In the adversarial system of litigation therefore, it is the parties themselves who set the agenda for the trial by their pleadings and neither party can complain if the agenda is strictly adhered to. In such an agenda, there is no room for an item called “Any Other Business” in the sense that points other than those specific may be raised without notice.”
29. The Amended Notice of Motion was crafted by and/ or on behalf of the interested parties herein, who knew or otherwise should known, the nature of Reliefs to seek from the honourable court.

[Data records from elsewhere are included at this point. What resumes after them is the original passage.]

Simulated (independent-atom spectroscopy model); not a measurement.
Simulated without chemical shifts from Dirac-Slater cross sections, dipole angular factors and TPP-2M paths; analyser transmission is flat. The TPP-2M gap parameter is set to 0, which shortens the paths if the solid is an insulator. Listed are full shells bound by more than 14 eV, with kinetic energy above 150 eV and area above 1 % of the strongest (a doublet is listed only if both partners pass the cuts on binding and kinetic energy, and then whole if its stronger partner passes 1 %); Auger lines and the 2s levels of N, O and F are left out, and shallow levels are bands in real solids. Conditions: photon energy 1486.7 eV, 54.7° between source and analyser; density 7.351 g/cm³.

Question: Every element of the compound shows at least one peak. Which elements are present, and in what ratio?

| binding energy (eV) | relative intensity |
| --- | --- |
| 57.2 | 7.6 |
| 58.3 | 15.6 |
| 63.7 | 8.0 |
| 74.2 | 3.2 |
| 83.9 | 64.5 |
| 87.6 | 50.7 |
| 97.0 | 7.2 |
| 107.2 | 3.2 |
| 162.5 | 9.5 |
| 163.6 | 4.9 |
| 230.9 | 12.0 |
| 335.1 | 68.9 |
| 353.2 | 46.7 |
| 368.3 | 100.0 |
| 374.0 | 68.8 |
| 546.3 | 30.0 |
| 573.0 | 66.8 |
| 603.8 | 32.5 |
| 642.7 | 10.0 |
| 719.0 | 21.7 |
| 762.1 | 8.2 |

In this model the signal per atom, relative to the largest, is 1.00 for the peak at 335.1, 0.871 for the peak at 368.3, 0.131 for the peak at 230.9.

30. Suffice it to say, that in the wisdom of the interested parties, they did not require an order of the court to deem same as admitted and/ or joined, as interested parties and in my humble view until and unless the interested parties are admitted as parties in the subject matter, they [same] would remain Strangers and thus be incapable of appropriating a right of audience.,
31. On the other hand, the interested parties herein, perhaps imagine that by filing the application and terming themselves as the interested parties, that such terminology and/ or self Baptism, would thus suffice, to constitute and make them, read, the Interested Parties, parties to the case.
32. In my humble view, a party who has not been admitted and/ or joined to an existing suit and who is seeking admission and/or joinder is either a proposed Defendant or proposed Interested Party.
33. Consequently, the Applicants herein are and remain proposed interested parties and it would take an order of the court, made pursuant to Order 1 Rule 10 (2) of the civil procedure rules 2010, to enable same to be embodied and/or conferred with the title interested parties and therefore be able to participate and/ or take part in the proceedings.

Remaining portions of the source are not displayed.